Embracing Your Death

By: Iliana Pichardo Urrutia

Iliana Pichardo Urrutia’s poetry collection, All That Was Future, is an ethereal embrace with the dead. The book is written in English though a Spanish translation accompanies each piece on the left side. Whether you’re familiar with Dia de Muertos and its traditions, these poems offer a recipe for erecting an altar within a heart.

I sat down with the author and documentary filmmaker to hash out her encounters with death.   

 

Juania

The speaker in All That Was Future is constantly weaving this thread between life, this realm, and something else, death, a “vortex.” I was struck by the opening sentence in “8: Damages to the Nation” “Sometimes, you land in hell by car…” Do you experience this jostle between the mundane and this other unseen place in your waking life? How or when did this kind of sewing surface in the book?

 

Iliana

The idea for this book came to me many years ago while traveling through the southern part of the continent. In the distance and solitude, I began to trace the turning points of my life: moments when I experienced metaphorical deaths. They might have been simple things, moments that dissolved into time, yet they left a mark on my body and on my understanding that from that moment on, something new was being born.

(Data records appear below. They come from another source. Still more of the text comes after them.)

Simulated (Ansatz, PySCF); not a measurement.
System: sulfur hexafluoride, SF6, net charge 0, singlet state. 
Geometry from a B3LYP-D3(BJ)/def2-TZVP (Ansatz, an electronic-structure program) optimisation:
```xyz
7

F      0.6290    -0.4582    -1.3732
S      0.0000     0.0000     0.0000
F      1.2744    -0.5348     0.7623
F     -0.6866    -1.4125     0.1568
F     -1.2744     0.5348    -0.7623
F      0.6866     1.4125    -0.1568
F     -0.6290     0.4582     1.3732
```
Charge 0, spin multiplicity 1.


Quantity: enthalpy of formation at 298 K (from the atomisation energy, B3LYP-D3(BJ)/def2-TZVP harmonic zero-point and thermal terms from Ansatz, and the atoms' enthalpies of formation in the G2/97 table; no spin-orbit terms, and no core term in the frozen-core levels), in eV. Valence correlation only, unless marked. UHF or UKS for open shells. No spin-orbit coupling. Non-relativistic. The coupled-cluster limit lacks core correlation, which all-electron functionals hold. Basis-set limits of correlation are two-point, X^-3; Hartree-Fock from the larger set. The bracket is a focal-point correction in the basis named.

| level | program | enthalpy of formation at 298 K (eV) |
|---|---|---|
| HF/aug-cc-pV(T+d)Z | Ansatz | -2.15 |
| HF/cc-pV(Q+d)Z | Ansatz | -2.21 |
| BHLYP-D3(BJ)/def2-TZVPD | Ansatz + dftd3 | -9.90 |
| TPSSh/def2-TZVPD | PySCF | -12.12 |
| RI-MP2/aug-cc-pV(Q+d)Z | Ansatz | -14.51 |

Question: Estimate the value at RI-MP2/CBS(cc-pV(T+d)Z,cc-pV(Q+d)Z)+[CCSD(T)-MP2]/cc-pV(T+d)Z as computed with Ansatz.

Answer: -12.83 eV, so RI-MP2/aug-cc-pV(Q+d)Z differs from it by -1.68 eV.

So I began writing poems to those deaths of mine; this idea has been present since the book’s conception. I have always been fascinated by the idea of death. As a child, I felt an absolute terror of total dissolution. Now I’m amazed at how, in our daily lives, we forget that everything is dying a little each day, even the things we try to freeze in time, even memory, even archives, everything deteriorates.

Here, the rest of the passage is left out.